You Can’t Go Home Again (because other people live there now)

On the way home from Wisconsin, we stayed a night in the northwest suburbs of Chicago, close to where we lived for 18 years. We got a surprisingly good rate on a room at a new and fancy Hampton Inn in Deer Park. On Saturday evening, we connected with old friends at Giordano’s Pizza. On Sunday, my wife went to our old church with a friend while I went birding.

My first stop was a random road in Lake County where European Goldfinches have taken up residence after being released in the area. If they were around seven years ago when I lived here, I never heard about it. But more on that at the bottom of this post.

I drove to Moraine Hills State Park and walked the trails. I was getting ready to leave when I met another birder. We got to chatting, and he asked my name. When I told him, he got all excited — he’d seen my name on eBird and knew of me. When he told me his name, I knew of him too — he’s the guy who’s been passing me in number of birds seen at all the local spots. He’s a lot more passionate about birding than I was when I lived in Cary. I even quit listing for five years or so and only started again when I moved to Colorado and discovered eBird. Anyway, he took my photo (“to remember what you look like”), and we chatted for about 45 minutes.

The colors at Moraine Hills were close to peak.

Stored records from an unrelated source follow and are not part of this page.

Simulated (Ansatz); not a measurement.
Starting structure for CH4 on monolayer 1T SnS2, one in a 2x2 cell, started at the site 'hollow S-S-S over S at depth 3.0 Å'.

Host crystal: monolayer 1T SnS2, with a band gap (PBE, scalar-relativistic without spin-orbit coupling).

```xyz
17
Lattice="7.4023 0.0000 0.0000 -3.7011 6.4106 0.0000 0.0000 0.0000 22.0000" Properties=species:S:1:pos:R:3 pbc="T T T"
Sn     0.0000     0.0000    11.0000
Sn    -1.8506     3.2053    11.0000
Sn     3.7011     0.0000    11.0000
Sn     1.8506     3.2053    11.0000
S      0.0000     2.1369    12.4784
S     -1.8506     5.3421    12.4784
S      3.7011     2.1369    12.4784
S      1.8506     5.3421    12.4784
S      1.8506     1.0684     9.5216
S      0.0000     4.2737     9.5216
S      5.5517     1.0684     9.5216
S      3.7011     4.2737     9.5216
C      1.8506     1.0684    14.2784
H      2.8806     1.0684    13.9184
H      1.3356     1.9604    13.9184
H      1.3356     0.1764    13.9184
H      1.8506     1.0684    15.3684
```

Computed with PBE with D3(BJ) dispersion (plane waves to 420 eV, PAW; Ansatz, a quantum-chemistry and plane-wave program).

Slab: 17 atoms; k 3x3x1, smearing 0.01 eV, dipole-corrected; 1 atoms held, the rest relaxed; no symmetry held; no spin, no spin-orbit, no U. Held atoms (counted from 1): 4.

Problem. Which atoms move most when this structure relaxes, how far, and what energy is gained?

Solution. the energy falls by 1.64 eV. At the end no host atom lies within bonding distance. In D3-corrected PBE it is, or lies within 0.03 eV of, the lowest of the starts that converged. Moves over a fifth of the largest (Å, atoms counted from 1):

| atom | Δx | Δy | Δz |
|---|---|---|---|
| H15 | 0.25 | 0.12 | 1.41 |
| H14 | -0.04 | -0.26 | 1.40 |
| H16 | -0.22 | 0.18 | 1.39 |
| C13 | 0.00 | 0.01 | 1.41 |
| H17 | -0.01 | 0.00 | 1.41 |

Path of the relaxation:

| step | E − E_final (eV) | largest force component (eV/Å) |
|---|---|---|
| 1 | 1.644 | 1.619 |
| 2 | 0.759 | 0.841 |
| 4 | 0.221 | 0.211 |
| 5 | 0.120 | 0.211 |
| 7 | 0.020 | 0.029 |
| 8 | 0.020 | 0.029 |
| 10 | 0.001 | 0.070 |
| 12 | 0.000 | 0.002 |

The other birder told me that Red Crossbills were being seen at a park in Crystal Lake. I headed over and birded there for about an hour, but didn’t see them. I drove past our old house in Oakwood Hills. The people who bought it from us foreclosed a year or so later, and last time I saw it, it was abandoned and looking pretty shabby. Whoever lives there now has got it looking nice again and has even done some work on the driveway and retaining wall that we couldn’t afford to do. I never cared for the house, but it’s nice to see it taken care of.

When we lived there, the address wouldn’t show up on any mapping software (the street name had recently been changed from Tip Top Lane to Lake Shore Drive). Friends and pizza delivery guys used to get lost all the time. We began telling people to pay no attention to street signs but to turn left by the red pickup. The pickup is still there, 18 years after we moved out, and it’s still in the same shape.

Our Cary house is a different story. The current owners have put solar panels on the roof and a library-on-a-stick in the yard, but the yard looks like trash and the gardens haven’t been kept up at all. I had that place looking sharp, so that’s kinda sad.

Two more bits of sadness. The Einstein Bros. in Barrington no longer sells bagel dogs. And the Catlow, while still there, is closed. Baloney’s is also gone.

I got a Chicago-style hot dog at a stand on Route 14 and spent a little while at another of my old birding haunts, Baker’s Lake. I picked up my wife at a restaurant near church at 3:00, and we headed south to Lincoln. The Hampton Inn there was old and in need of updating. The woman told me $154 for the night, but when I expressed my disappointment with that price, she called another hotel across the road and asked their rate. Then she looked at me and said, “I’ll match it. $104. So that was nice.

On Monday, we drove the rest of the way home, stopping at a couple places in an unsuccessful attempt to see a Eurasian Tree Sparrow. We got home around 5:00 after a slow-paced but pleasant 10-day vacation.